Taking our show on the road

November 12th, 2008 · No Comments · Tags: ··

I took one dance and 7 dancers on the road last week.  The schedule made a lot of sense.  We were invited to perform a cultural dance at an arts forum; a second opportunity to perform at a professional development conference was two days later.  Small group, recess-time rehearsals, short dance, two quick trips, good experience for the kids, piece o’ cake…


Ten students were interested. Several dropped out along the way, faced with the burden of choosing Tinikling rehearsal over tetherball at recess.

Permission slips were needed… Kelly and Danique got their grammas to sign almost immediately. I managed to corral our Spanish language interpreter to communicate with Juan’s mother at our start-of-the-year Open House — she signed, volunteered to drive Juan, and was even willing to pick up Steven.  Steven brought in his.  Shay’s permission came in after I said she couldn’t rehearse anymore without it. Janaea, Dayjanique, and Lanisha required the same threats.

Then I visited the space with the officials who were organizing the Arts Forum and discovered they’d changed the timing, so we were scheduled to perform an hour and a half later.  New permissions slips needed.

Costumes seemed like a good idea…  Dresses for the Thursday performance; dark pants & red shirts for Saturday. No one had a red shirt, so I scrounged.

Rides were needed… Danique’s gramma and Juan’s mom could drive. Shay’s mom could drive her, but no one else. Due to district restrictions, I couldn’t drive, but I could ride with my husband as driver.  What a treasure he is! Danique’s gramma would pick up Kelly; Juan’s mom would take Steven. Shay’s mom would take Shay. My husband and I would pick up Janaea, Dayjanique, and Lanisha at one house and take them home to separate houses.

Did I mention that hardly any of the parents return calls? That someone’s phone was disconnected? That one of the phones had a frequent message saying, “This voice mail is not receiving messages at this time”?  That when I called one home, my student answered, saying no one was home, only to reverse herself and put an adult on the phone when she found out it was me?  That one student had moved since returning her emergency form? That one student’s house didn’t show up on Google maps? That Lanisha came into my classroom the morning after I finally talked with her mother, with an expression that mingled awe, admiration, and sheer pleasure, saying, “You called my mom!”

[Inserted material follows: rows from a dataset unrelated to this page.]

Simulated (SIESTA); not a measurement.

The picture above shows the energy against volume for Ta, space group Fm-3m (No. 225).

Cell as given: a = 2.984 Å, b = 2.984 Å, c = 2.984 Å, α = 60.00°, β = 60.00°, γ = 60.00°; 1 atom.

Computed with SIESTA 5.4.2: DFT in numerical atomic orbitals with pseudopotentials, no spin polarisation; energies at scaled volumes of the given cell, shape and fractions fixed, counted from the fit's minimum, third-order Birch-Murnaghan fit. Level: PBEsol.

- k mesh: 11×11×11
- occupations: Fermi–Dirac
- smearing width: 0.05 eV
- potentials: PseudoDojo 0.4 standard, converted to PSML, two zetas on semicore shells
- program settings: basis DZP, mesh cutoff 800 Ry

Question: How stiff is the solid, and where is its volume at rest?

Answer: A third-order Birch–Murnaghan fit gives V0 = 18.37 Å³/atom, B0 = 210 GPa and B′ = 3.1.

Steven’s mom wanted to see the performance, so I arranged for Juan’s mom to pick them both up for the Arts Forum event. Our Spanish interpreter explained the timing and locations to Juan’s mom. Then, I learned Steven’s mom didn’t want Steven to go to either performance without her, so rides were needed for both events, along with a younger sister.  More communications in Spanish with Juan’s mom. Then, I heard Steven’s mom didn’t want Steven going in any car without proof of the driver’s safety record. By this time, we were communicating with Steven’s mom through an interpreter in Tagalog. Along the way, it was difficult to determine whether it was Steven or Steven’s mom who was reticent. Then, it turned out Steven might not even be home from day care in time to be picked up. Finally, Steven’s mom nixed the whole thing — on the day of the first performance.  Rushed notes in English and phone calls in Spanish went home to Juan’s mom, to tell her NOT to pick up Steven and his mom.

At the last minute, it became apparent I didn’t just need permission for kids to ride in private cars… I needed copies of driver’s licenses and insurance.  I enlisted another teacher to pick up Kelly. So Danique came with her gramma, Shay came with her mom, Jose’s mom brought him, and my husband and I picked up Janaea, Dayjanique, and Lanisha.  Steven couldn’t come. The performance at the Arts Forum went splendidly, with dancers adjusting to the new space on the spur of the moment and improvising around the hole left by Steven.  The audience warmed to them along the way, and it sounded like thunderous applause to the kids by the time they finished.

Two nights later, my husband and I picked up Janaea, Dayjanique, and Lanisha again (we clocked 80 miles that day), and Danique got there with her gramma. Kelly was gone to California… Shay called and said she couldn’t come… Juan didn’t show up. We rechoreographed to cover the missing: Kelly, Shay, and Juan.  At the last moment, Juan showed up, too late to change anything.  Waiting to perform, my kids were a bundle of nerves, alternately leaping down the hallways and tussling with each other noisily.  In position backstage, they were beside themselves, with Juan doubled up from a mysterious stomach pain (butterflies?) and the girls doing high kicks — but amazingly, quiet.  Onstage, they danced their hearts out — not polished like the other studio groups that were performing, but fresh, excited, and very present.

In their own words:  “It was very fun. This year was our first year that we showed this performance to adults. We was afraid but we did it. We was happy for the dance. It was the best performance. Tinikling was the best time of our life.”

…it wasn’t a piece o’ cake, but their excitement was delicious!